Visiting the Forces Exhibit at the Contemporary Art Center of Virginia by Savvy Mom Ruth Paget



Visiting the Forces Exhibit at the Contemporary Art Center of Virginia by Savvy Mom Ruth Paget


It was easy to indulge Florence in art exhibits in Virginia Beach.  We took a brisk walk in Virginia Beach and then entered the Contemporary Art Center of Virginia.

They had a neat exhibit called Forces: Art of the End of the 20th Century about work with non-traditional materials called “Basic Life Forces” as the brochure called it.  The work Laurent liked the best was called Russian Constructivism via Venice Beach 1994 by James Ossi.

This rectangular pane of glass spouted bubbles inside its sculptural framework.  Florence, the bubble princess, tried bursting the bubbles by reaching for the bubbles.

My favorite exhibit was Bubis Vekris’s work called Split Particles of Rain, 1995.  This work required you to enter a darkened room.  Red lights that looked like cascading particles of rain fell down around you in this room.

This rain exhibit led directly to Shu-Mia’s Holographic Floor, 1996.  We amused ourselves by walking around and seeing what emotion would be on a face popping up from the floor.

The faces in the holographic floor were all Asian, which brought back the prediction of my high school art history teacher, who said that “art will cross all national, racial, and gender lines in the 21st century.” (Dr. Cletie Tyler – Cass Technical High School Art History Teacher and later Director of Art Instruction for Detroit Public Schools.  Susan Rice was also one of my Art History Teachers at Cass Tech.)

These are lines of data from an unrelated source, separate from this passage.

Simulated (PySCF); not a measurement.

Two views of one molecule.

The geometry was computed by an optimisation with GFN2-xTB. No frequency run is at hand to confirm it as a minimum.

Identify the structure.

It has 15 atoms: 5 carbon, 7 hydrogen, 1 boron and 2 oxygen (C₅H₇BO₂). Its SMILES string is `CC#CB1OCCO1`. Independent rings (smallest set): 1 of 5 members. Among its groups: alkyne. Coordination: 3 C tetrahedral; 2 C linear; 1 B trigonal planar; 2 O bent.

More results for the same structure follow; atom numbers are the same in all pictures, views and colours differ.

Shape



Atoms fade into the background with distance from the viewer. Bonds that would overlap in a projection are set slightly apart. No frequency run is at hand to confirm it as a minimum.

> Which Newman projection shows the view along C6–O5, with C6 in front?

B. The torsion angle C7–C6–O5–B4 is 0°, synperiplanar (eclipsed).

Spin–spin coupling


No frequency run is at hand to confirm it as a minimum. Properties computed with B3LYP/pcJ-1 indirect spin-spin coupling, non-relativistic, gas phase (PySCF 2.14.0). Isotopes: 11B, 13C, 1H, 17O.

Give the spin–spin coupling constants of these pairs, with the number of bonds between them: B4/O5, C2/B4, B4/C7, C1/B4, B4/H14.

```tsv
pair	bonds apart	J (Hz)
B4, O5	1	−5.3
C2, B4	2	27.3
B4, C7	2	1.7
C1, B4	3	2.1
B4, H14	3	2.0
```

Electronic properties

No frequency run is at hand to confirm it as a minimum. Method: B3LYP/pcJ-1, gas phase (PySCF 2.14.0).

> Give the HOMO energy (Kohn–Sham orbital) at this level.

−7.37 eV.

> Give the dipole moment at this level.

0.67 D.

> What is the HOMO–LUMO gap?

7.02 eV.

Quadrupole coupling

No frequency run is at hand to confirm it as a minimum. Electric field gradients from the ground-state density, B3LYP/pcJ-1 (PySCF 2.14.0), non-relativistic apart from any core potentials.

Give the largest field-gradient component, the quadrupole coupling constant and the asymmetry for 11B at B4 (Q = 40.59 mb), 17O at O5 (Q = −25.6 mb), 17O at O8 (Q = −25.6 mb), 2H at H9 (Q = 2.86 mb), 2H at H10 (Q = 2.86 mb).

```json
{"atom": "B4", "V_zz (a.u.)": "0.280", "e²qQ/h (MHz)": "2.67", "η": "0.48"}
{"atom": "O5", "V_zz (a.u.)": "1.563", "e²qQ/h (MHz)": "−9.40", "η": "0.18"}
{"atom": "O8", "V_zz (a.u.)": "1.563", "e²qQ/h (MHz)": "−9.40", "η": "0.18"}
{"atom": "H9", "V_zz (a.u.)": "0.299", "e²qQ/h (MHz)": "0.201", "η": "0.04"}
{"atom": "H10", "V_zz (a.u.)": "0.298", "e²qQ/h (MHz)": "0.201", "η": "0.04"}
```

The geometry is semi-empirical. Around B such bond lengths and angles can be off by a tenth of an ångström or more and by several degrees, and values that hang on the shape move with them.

By four, Florence’s favorite exhibit was an entire room dedicated to the three-dimensional strobe light artwork called Mother May I? by Gregory Barsamain.

The strobe light whirled away to the side of the room and hanging from the ceiling in the center of the room was blue blob.

As the strobe light turned, a green hand would reach in and out and take out a ping-pong ball.  We danced in the room to the rhythm of the ping-pong ball.

Florence also rolled on the ground and ran into Laurent and me.  Then, we all got on the ground, crawling around, laughing.  Some serious art lovers came by and left the room, making us laugh even more.  We left, so they view the work.

Florence was certainly developing a love for modern art that day.

Later in the evening while I was sipping some Darjeeling tea, I thought of how expensive it is to produce modern art.

Holograms do not strike me as a cheap medium.  Who financed modern artists?  You had to be rich just to start out.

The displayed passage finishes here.